Model | Accuracy | Speed | Overall |
---|---|---|---|
BAYES | 0.755 | 0.1949105 | 0.1471575 |
RF | 0.745 | 0.2840448 | 0.2116133 |
GBM | 0.745 | 0.2726653 | 0.2031356 |
MARS | 0.740 | 1.0000000 | 0.7400000 |
PART | 0.735 | 0.8298587 | 0.6099461 |
BAG-CART | 0.735 | 0.2855187 | 0.2098562 |
C45 | 0.700 | 0.2731981 | 0.1912387 |
Comparing German Credit datasets’ accuracy, we observe that Naive Bayesian top the list at more than 75% accuracy while C4.5 exceeded 72.5% accuracy on the dataset.
From these observations, we should definitely include Naive Bayesian as prime models to tackle german cedit data.
Speed can also be determinant when selecting a model. Microbenchmark data allow us to compare average time used by the 7 models using a 5-run average. Normalized data is obtained by dividing all times by the minimum time recorded. Transforming time into Speed involves taking the reciprocal values.
Overall ranking is obtained here by merely forming the product of Accuracy x Speed. We observe overwhelming dependencies on Speed, with only MARS contenders for the German credit dataset.

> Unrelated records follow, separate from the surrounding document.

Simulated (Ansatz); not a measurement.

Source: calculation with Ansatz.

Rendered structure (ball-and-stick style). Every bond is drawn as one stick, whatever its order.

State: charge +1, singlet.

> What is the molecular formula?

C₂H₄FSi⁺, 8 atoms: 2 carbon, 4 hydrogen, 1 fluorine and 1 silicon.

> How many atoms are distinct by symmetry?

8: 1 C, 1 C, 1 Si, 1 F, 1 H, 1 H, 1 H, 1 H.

We have compared 7 Machine Learning models and benchmarked their accuracy and speed on German Credit datasets. Although ranking accuracy seemed consistent these models, model execution speed which is often also a factor showed strong dependencies, so that combined ranking remains strongly dataset dependent.
What it means for data scientists is that benchmarking should remain in the front- and not on the back-burner of activities’ list, as well as continuous monitoring of new and more efficient and distributed and/or parallellized algorithms and their effects on different hardware platforms.
We have evaluated the accuracy on datasets and the analysis However, Speed ranking could reduce our options. We will continue to monitor benchmark new Machine Learning tools by applying them to broader datasets.